The government realizes this and provides a valuable tool to help you recover in the form of bankruptcy. In spite of the stigma surrounding it, the process is nothing to feel shame about. People from all walks of life, including famous stars, experience monetary difficulties, often through no fault of their own, that lead to them filing for bankruptcy. What kind do you need, though? While the U.S. has six types, only two, Chapter 7 and Chapter 13, are relevant to regular consumers like you. The two differ from each other in a couple of key areas.


One of the major differences between the two is how you qualify. It basically comes down to your income. For Chapter 7 bankruptcy, you must make below the state average or pass a means test. If you fail to meet the earnings requirement or are behind on a mortgage and want to retain your home, then you need to consider Chapter 13 bankruptcy.

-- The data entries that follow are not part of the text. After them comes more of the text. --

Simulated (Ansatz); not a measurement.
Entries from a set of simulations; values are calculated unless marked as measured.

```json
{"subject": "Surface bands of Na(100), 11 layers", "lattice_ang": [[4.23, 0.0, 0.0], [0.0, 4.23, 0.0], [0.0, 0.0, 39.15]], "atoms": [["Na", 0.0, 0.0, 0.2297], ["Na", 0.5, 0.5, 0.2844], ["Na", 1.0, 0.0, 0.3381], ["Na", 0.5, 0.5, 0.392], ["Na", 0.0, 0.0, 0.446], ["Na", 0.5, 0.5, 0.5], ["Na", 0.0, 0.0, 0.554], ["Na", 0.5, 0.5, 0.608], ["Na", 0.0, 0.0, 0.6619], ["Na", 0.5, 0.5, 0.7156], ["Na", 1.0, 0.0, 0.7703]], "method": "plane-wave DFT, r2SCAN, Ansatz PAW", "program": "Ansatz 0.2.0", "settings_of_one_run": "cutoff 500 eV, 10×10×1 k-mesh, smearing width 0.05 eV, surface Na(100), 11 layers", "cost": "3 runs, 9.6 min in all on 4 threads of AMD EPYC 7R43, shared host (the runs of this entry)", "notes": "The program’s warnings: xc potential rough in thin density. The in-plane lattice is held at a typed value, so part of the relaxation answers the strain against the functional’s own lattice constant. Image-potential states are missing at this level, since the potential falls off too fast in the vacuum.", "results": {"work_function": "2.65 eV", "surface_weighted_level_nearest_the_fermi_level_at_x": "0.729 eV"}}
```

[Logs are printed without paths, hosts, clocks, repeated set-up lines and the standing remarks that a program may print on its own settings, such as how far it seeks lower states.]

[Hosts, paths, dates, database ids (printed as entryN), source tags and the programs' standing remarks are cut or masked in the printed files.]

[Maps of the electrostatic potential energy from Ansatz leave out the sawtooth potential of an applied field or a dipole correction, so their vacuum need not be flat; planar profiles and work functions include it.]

The other main distinguisher between the two chapters is how they eliminate your debt. In Chapter 7 bankruptcy, your property is exempt and resulting in no repayment to the creditors. A Chapter 13 bankruptcy involves the development of a payment plan over a three to five year period of time making a Chapter 7 much faster.

Both Chapter 7 and Chapter 13 bankruptcy are viable avenues for wiping the slate clean and gaining a fresh start. However, there are certain kinds of debt (student loans, child support and alimony) that neither covers.